Lessons from Baseball: More than a Sport

October 16, 2011
By rymoe95 BRONZE, Eatonville, Washington
rymoe95 BRONZE, Eatonville, Washington
4 articles 0 photos 0 comments

I plant my left foot in place. After scratching the dirt, my right also finds its groove. I wave the bat; once, twice, and a third time. Wiggling my fingers, I find my grip, allowing my hands to feel connected to the rubber handle. It feels heavy. I gently roll the bat out in front of me, and back into position. I settle my heart rate, bend my knees, and stare deeply into the eyes of the pitcher. Nothing can compare to the feeling, the rush, and the excitement. When the bat makes sold contact with that spherical mass of leather, joy fills my soul. I propel myself towards first base, one powerful stride at a time. Suddenly, a million questions flood my mind. Was it far enough? Was it hard enough? Am I fast enough? No. Moments from the safety of that white bag, the ball arrives in view, in the waiting mitt of my opponent. The feelings of failure and disappointment rush throughout me as the umpire cries “out!” Although the inning is over, the game is not. Baseball is a game of challenges, successes, and failures that encompass many components applicable to life.

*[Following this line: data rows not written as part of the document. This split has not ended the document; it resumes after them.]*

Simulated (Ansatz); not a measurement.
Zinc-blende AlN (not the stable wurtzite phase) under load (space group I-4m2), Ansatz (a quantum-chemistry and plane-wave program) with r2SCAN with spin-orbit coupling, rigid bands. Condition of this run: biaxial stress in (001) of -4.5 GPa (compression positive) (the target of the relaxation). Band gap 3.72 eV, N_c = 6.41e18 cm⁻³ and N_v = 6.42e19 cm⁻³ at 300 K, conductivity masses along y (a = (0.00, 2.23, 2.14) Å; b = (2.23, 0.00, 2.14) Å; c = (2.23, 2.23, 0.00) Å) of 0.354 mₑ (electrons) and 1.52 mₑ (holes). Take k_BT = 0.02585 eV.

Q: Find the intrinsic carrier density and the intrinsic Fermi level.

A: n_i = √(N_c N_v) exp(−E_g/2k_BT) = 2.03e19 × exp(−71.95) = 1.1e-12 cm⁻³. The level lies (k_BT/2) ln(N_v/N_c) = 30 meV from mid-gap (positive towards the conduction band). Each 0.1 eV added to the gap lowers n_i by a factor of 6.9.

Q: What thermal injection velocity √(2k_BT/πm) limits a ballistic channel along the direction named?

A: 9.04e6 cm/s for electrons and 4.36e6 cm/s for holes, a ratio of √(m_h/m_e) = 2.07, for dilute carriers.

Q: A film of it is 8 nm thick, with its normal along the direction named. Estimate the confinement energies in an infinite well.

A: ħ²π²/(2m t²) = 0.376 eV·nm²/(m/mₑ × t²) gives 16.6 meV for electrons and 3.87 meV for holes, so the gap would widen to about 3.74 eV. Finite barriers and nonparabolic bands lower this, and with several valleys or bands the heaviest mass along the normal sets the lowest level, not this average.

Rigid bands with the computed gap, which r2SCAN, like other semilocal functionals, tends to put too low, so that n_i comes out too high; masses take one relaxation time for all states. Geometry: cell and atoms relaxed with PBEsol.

One important thing that you can note is that baseball is a game of dealing with defeat. Take the batting average of the great Albert Pujols for instance. After playing in the MLB for eleven seasons, he hits at an incredible average of .328. To anybody who knows baseball, this is impressive. Due to this number, his contract with the St. Louis Cardinals gave him $111,000,000 over the past eight seasons. However, take a look at that average again. A .328 batting average means that for every 1000 at bats he has, he gets 328 hits. When we reduce this, Albert Pujols will get a hit 3 out of every 10 times he steps up to bat. But when looked at in a different light, Pujols, arguably the greatest player currently playing baseball, fails 7 out of 10 times!

Now, being a high school student is obviously nothing like the life of a professional, but still, we face similar trials on the field. I’m not an impressive baseball player by any means; I’ll admit that easily. But, what I can do, is bounce back from failure. Sophomore year, I hit for an average of .198. I was able to accept failing 8 out of every 10 attempts, and still kept going. Baseball is the ultimate way to learn resilience.

Baseball is also an incredibly unique sport. Take a look at any other major sport, and you’ll see things in common. Football, basketball, hockey, and even soccer all have their quick, timed, and swift movements in common. Besides minor breaks in play, something will always be moving and the clock will always keep ticking. What we can learn from baseball is the virtue of patience. The field has nine different positions. However, seven of them will rarely make contact with the ball. The pitcher and catcher control the game, and as long as they do their job, the rest of the crew will have little to do. A baseball player must learn to remain focused.

Playing first base, I have very few things hit my direction. I remember a particular game against Bethel High School last summer. During the third inning, I did not touch the ball once. All of the outs were made by either the pitcher or an outfielder catching the ball. It seemed that nothing would be hit my way. Two outs into the fourth inning, this feeling continued. Just when I thought that I may never get the change to make a play, crack! A line drive was sent towards my head, and about a foot higher. With quick reactions, I reached up and snagged that hit, getting an out and preventing a base hit that could even have been a double. I never lost focus. Boredom may have beaten out the patience of a normal kid, but because of baseball, I leaned not only how to draw out my patience, but also how to focus my mind into getting the job done, no matter how quick my reactions must be.

Baseball isn’t always looked upon as the most physical of all sports. Honestly, it does not involve much athleticism or stamina in comparison to the aforementioned popular sports of today’s world. However, what makes it unique is the amount of mental toughness that can be drawn from playing baseball. In my young life, I have learned more from playing baseball in those springs and summers than from any other time in my life. Baseball has built my mental abilities, and taught me so much about being a true person, strengthening my way of life in the world. To me, it’s more than a sport; it’s the classroom of life.